President Obama is setting a dangerous precedent by suspending his enforcement of laws on health care, immigration, drugs, banking and so much else, but the courts may soon be asked to throw a brushback pitch. That is, unless a rump group of backbenchers undermines the legal challenge.

Mr. Obama’s practice of unilaterally waiving his duty to faithfully execute statutes has been abetted by a presumed lack of legal “standing” to contest his suspension. To the extent individuals have not suffered concrete injuries that the courts traditionally redress, he feels he can act without consequence to create whole-cloth regulatory regimes. This makes the inherent Article I powers of Congress irrelevant, with perhaps permanent damage to the separation of powers and political accountability. If Mr. Obama gets away with it, the next President probably will too.

But Congress may yet have a way to challenge this usurpation in court. The Washington constitutional litigator David Rivkin and Florida International University law professor Elizabeth Price Foley have developed a legal theory that would allow for judicial review to resolve this dispute between the political branches on the merits. Members of Congress as individuals cannot sue as individuals over passing political disputes. But when the President is usurping core legislative powers, Congress as an institution can sue to vindicate this constitutional injury.

Short of impeachment, there is no other way for Congress to defend its rights, and the Rivkin-Foley case is narrow and limited—and should survive judicial scrutiny. The idea has secured the interest of the GOP leadership, which may soon authorize a House-led lawsuit.
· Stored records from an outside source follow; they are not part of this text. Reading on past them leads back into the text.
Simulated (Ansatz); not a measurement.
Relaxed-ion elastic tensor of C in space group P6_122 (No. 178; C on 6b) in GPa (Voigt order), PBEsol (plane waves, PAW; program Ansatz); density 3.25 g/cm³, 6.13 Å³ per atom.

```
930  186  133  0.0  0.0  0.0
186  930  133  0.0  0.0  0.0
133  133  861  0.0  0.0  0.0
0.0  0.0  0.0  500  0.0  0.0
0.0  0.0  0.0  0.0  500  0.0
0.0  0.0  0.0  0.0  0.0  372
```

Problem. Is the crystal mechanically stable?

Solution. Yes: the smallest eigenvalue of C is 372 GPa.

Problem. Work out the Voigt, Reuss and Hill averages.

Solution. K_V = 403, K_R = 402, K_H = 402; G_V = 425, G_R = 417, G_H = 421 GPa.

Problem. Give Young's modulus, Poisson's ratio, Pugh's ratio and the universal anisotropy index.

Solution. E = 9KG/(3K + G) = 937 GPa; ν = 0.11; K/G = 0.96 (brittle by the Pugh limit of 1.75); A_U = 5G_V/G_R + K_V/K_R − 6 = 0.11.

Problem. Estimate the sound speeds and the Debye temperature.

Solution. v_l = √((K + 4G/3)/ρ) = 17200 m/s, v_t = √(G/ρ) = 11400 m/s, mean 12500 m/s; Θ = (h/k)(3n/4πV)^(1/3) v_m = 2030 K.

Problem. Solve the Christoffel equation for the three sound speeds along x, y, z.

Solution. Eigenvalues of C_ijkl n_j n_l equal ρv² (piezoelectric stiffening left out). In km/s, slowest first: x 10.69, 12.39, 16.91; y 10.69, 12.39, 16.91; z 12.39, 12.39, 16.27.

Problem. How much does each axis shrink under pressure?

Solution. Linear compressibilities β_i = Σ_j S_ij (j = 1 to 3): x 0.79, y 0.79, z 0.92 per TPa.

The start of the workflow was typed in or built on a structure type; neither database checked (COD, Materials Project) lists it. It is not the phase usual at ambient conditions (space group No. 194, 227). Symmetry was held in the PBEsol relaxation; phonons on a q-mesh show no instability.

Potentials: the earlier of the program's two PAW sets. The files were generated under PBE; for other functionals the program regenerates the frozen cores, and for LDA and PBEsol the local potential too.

The problem is that a handful of junior Members may move to pre-empt the House challenge with their own claim in a way that could undermine House leaders. As a legal matter, the formal imprimatur of Congress is important and serves as a limiting principle. Institutional challenges will be rare for only the gravest suspensions of law and keep sealed the Pandora’s box that would be the endless deluge of ad hoc political lawsuits against the White House.

Backbench fervor may also get the better of legal precision. The Rivkin-Foley theory would itself set a precedent and depends on careful arguments. Mr. Rivkin was the legal innovator behind the challenge to ObamaCare’s individual mandate and his ideas persuaded a majority of the Supreme Court, even if Chief Justice John Roberts ultimately got cold feet and called it a tax.

But that case was harmed in the lower courts—and in the court of public opinion—by sloppy reasoning from politically ambitious litigators. Rump litigation could interfere by casting doubt on this case too.

The courts have long turned back flailing suits from individual legislators, from attempts in the 1970s to police the conduct of the Vietnam war to more recent efforts by Dennis Kucinich and others over Iraq. But personal pique as much as conviction seems to be a motivation in this dispute. Some Members just don’t like Speaker John Boehner and prefer to sabotage him at every turn, even in this case when he would be doing a public service by hazarding his own reputation and office.

More judges are pushing back against Mr. Obama’s abuses when individuals with standing have sued, and the courts may be open to a larger challenge that resolves the dispute in a constitutionally peaceful way. But defending Congress’s prerogatives requires Congress.

The Standing to Sue Obama – WSJ.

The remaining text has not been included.